Bach and Prokofiev



I seem to be suffering from mild melancholia lately.  I ascribe it to my schedule.  Yesterday I began (for the first time) to entertain ideas of retiring from church work someday.

I guess I feel like I’m getting old to keep banging my head against this particular wall. I enjoy the work, but I tend to turn it into an obsession and make full time gigs out of part time ones.

This notion ebbed a bit when one of the musicians I asked to join me in performing the Bach Cantata movement the  choirs are learning quickly said yes. So now I have a violin and myself on organ for it. I sat down and transcribed her part.

The oboist is giving it some thought. The cellist did not respond. One violinist turned me down. Time for the “whatever shrug” that I have been using to keep stuff in as much perspective as I can.

I will wait a bit before emailing the violinist her part. If the oboist says yes, I will give the violin some oboe II parts when it rests. If the oboist says no, I will give her oboe I parts. And in case I will give instrumentalists parts with the cuts that I made in it.

As I was rehearsing at the organ yesterday I realized that the page turn scores I made are so high that no singer or instrumentalist could see me conducting.

Oops. Made shorter scores.

Daughter Elizabeth

and Edison the cat arrive tonight.

That will be nice, especially the daughter part. Eileen and I will be cat sitting indefinitely while Elizabeth joins her partner Jeremy to live in Beijing.

My Mom actually came over to my house yesterday and ate her Wendy’s cheeseburger with me. It’s been some time since she’s had the strength and inclination to do something like that.

The dance department chair has requested some Prokofiev

and Rachmaninoff

for some dance combinations. Unless an instructor is specific about the piece, I find this pretty tricky. I can play pieces by these composers, but do they fit in character with what the instructor expects. Yesterday she asked for a mazurka. My brain went blank. What she needed was so far distant from my experience of Chopin mazurkas that I didn’t even associate them. I did manage to improvise something that fit the dance. It barely related to what I think of as mazurkas but it worked.

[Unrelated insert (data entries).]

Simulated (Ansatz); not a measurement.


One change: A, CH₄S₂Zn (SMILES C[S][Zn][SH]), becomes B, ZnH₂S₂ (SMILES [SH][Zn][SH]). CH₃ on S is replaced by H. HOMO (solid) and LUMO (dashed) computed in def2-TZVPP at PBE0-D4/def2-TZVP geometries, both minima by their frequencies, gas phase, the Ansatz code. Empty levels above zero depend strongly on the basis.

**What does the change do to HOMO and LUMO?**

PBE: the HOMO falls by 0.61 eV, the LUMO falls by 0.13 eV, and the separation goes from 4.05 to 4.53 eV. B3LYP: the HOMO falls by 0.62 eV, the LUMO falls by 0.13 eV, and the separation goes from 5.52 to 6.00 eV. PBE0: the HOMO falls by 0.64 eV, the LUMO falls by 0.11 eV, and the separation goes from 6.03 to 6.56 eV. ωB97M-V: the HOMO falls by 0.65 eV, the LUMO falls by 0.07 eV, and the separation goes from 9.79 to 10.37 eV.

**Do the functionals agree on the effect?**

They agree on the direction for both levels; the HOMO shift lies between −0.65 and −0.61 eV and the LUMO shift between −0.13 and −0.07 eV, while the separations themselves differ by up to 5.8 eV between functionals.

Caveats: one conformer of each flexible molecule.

I had some Prokofiev and Rachmaninoff with me in case she asked for it. She didn’t. Interestingly while looking through my Prokofiev scores I found some music that intrigued me. I slowly played through a couple pages of his etude in D minor Op. 1#2  yesterday and before that several pieces from his  Music for Young People Op. 65. The latter represents him as a composer at his height of his abilities. The music is not too hard but not really for beginning students.

I do like Prokofiev and am glad to get sucked back into his work. I have rehearsed several movements from his piano sonatas and find them pretty profound. I think he has something to say to me.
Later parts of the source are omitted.